Runtime asset partitions
See original GitHub issueI’ve seen a couple cases recently where it would be helpful to have “runtime” asset partitions. I.e. a partition is added to an asset when a job runs, rather than at definition time.
What we’ve heard
How can I handle a data asset in dagster which is partitioned - but there is no clear notion i.e. date when an update occurs? For example, let`s assume some external (public) dataset like https://data.world/buffalony/ru4s-wz29 or https://data.buffalony.gov/Quality-of-Life/Recyclable-Materials/ru4s-wz29 should be polled for changes (once every day/week/whatever) and if fresh data is available, the data is downloaded and stored in a data warehouse for this specific asset in a new partition. I.e. how can I harmonize the notion of a partitioned asset with the daily trigger to check for updates and an asset which might update only every now-and-then?

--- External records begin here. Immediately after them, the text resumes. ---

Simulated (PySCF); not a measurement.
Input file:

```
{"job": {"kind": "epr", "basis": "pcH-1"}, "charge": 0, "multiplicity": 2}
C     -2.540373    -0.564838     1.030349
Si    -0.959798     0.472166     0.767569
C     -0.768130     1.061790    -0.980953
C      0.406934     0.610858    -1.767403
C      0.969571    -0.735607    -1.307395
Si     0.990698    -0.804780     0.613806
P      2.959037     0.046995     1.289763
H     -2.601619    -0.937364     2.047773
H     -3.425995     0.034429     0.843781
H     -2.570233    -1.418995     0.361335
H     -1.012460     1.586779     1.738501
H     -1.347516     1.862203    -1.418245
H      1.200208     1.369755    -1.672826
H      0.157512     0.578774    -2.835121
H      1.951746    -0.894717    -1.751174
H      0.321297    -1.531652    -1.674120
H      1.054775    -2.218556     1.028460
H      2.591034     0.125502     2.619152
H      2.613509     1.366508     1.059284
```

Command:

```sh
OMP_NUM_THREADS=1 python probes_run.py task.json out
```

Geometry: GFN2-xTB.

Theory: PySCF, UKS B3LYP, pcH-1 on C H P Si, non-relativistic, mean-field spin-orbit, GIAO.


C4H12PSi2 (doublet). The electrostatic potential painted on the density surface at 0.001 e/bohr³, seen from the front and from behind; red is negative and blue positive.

- Daniel Michaelis - https://dagster.slack.com/archives/C01U954MEER/p1652275233509229
- David Elston - https://dagster.slack.com/archives/C01U5LFUZJS/p1657569889121039?thread_ts=1657562095.567059&cid=C01U5LFUZJS
The use case I’m looking to support is to partition my assets by our customers (as we run manage many assets in a single tenant manner), I would imagine any user wanting to manage software-defined assets in a single tenant manner would stumble on the same blocker. I know there is some conflict between the defined/deterministic nature of software assets and dynamic partitioning, however I feel this is probably a relatively common use case.
We have discussed having a static config and generating the assets but our customer base is not static (and infact we actually partition again inside a particular customer).
We would effectively have to redeploy the entire repository anytime we created a new customer, which in the long run is unsustainable.
Are there plans to support dynamically partitioned Assets in the future or a way to do the following with current features? In essence, I need to process experiment results and would like to use partitioned assets for that. Every few days (inconsistent) an experiment result will be made available for Dagster to process, and I would like to handle each result as a separate partition. The list of partitions would have to grow dynamically and be re-fetched before kicking off runs for missing partitions.
- Zhiyuan Ma - https://dagster.slack.com/archives/C01U954MEER/p1663100865538039?thread_ts=1659814177.446119&cid=C01U954MEER
I am facing a similar use case. We have external service that generate datasets, and the dagster pipeline is to pick up each dataset and run through a set of ops.
- tga
hi, I am trying to pass input files (file key really) through a processing pipeline, generating the original and each intermediate step as an asset (with keys like file1_step1, file1_step2) so I have an ingest job that takes the file key and applies the graph, and the steps are called correctly, I’m just not sure how to use assets in this case
as far as I can tell, the docs treat software defined assets as a fixed thing, with a key given by the function name – not a template for generating dynamic assets based on input (edited)
that’s the part that kills it for me – if I come back later and materialize one of those virtual assets, it’s not possible (I think) to automatically rematerialize downstream assets that depend on it, because they’re not linked – so what’s the value of having assets in the first place then?
there are a few assets that it’s helpful for me to write custom logic for, but mostly it’s just the same logic over and over again on a different S3 prefix. not sure if I’m misunderstanding something fundamental but none of the docs seem to really cover it
the data I’m working with is sets of microscope images that are pretty diverse in their context (in terms of acquisition, subject, etc.) but for which there are also some standard algorithms that can be run over them. I’m not sure what the implications of trying to group them all together into a single “image” asset and then attempting to partition them appropriately would mean for us
Briefly, I have a pipeline for processing the files in a manifest, and the number of manifests will grow over time. Each manifest should be processed only once unless it’s updated. I’m wondering how to best handle the dynamic nature of my inputs (i.e. the file manifests).
Hello, I would appreciate if someone could point me in the right direction here as I am new to Dagster. I want to create a new asset (text file 2) from a source asset (text file 1). Text file 1 is stored in AWS s3 and I also want to store text file 2 in AWS s3. The files are named by a unique ID (e.g. id123456.txt), and new files show up in AWS s3 daily. The id also shows up in a database before the file shows up in AWS s3. I would like to be able to create the new asset (text file 2) from all existing source assets (text file 1) and from any new source assets (text file 1) that show up each day. Could anyone describe to me how I should be thinking about this? In my head I am thinking that I should start by using the ids in the database table to define a partitioned asset? (edited)
Design / implementation
Two flavors of this we could imagine:
- The partition is provided at the time the run or step is kicked off. This would mean that you’d still be able to “backfill” over these partitions, as well as include them in the ASSET_MATERIALIZATION_PLANNED events.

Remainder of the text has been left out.